TV Advertising Remains Huge Sales Motivator for Car Buyers, Even in Digital Era

Thinking about abandoning TV advertising and shifting your ad budget over to digital?  Well, be sure you read this article to the end.  The eyeballs may not be where the experts say they are, and the most effective place to drive awareness about your dealership may surprise you.

This Forbes article, published in December of last year, gives you the cold hard facts about how auto dealer advertising on TV is still a main driver of traffic to dealer websites, and that television advertising actually move millennials to take action more than you think.

TV Advertising Remains Huge Sales Motivator for Car Buyers, Even in Digital Era

TV Advertising Remains Huge Sales Motivator for Car Buyers, Even in Digital Era

If you've got any doubts that television advertising retains a crucial role in feeding the automotive marketing funnel, just turn on the TV for a few minutes this holiday season. Inundation with holiday-themed brand and regional dealer commercials for Audi, Honda, Toyota, Jeep, Ford, Chevrolet, Cadillac and others will ensue.

Just as auto brands face a big need and opportunity to move the metal now in what has become a hugely important December each year, it seems they may be rediscovering the role that television advertising can play in encouraging actual car sales as well as in creating brand awareness and impressions.

Much of the former role has been parceled out to digital advertising over the past decade, but campaigns like Lexus' annual "December to Remember," as well as some new data from the Video Advertising Bureau (VAB), suggests that many auto marketers are giving a closer look to the capabilities of TV.

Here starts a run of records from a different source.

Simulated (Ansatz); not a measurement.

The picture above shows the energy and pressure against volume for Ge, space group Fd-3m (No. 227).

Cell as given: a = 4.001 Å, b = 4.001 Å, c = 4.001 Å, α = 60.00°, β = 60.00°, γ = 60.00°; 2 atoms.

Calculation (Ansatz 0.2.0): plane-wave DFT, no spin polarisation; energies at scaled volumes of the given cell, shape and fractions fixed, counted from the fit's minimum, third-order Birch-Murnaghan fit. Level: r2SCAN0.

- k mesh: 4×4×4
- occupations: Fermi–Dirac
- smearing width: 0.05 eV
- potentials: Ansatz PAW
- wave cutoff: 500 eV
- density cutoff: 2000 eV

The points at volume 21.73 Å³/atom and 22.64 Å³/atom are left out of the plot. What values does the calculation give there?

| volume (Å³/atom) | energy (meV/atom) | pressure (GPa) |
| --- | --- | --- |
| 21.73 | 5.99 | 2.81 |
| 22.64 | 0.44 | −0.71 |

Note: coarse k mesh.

"The truth is that TV and digital work together very well," Sean Cunningham, president and CEO of the VAB, told me. "TV has done a good job of fueling digital, which does an especially good job with dealer offerings. But too much of the attribution for success has been assumed to be digital. Now we're seeing more awareness that it was the wrong division of labor."

Black Friday sets up a December to Remember in Car Dealer Advertising

Consider the deluge of TV advertising for the crucial holiday promotion season that has emerged for the auto industry over the past several years, for the first time turning the period into a fertile sales season after it pretty much had been deadsville for most of the industry's history.

"There was $161 million spent on Black Friday on automotive advertising on TV alone," Cunningham noted. "And the reason is that the industry knows right now is the period when they have to move those vehicles, an inordinate volume of units. And when you need to mobilize customers en masse, in a tight timeframe between now and the end of the year, they understand that TV is going to light up their online instruments and fill dealer showrooms with traffic."

 "Start Your Engines," a new study by the VAB that surveyed active auto shoppers in November, found that TV carried the most influence of all media throughout their decision process. It turned out that millennials were twice as likely to become aware of their local car dealership via TV (56 percent) than the next leading means, online search (26 percent), while 25- t0 54-year-olds were also more likely to turn to TV (53 percent) than search (30 percent).

And when it came to deciding to take a test drive, 40 percent of millennials and adults aged 25 to 54 cited TV as their primary motivator.

"These findings fly in the face of several automakers' recent requirements that 50 percent of local advertising go to digital media," said Evelyn Skukovich, VAB's vice president of strategic research and insights. "TV ads are pointing people to dealers and putting them in cars. And most often it's TV ads that direct people to auto websites, which is consistent with the catalyst role that TV plays in social media."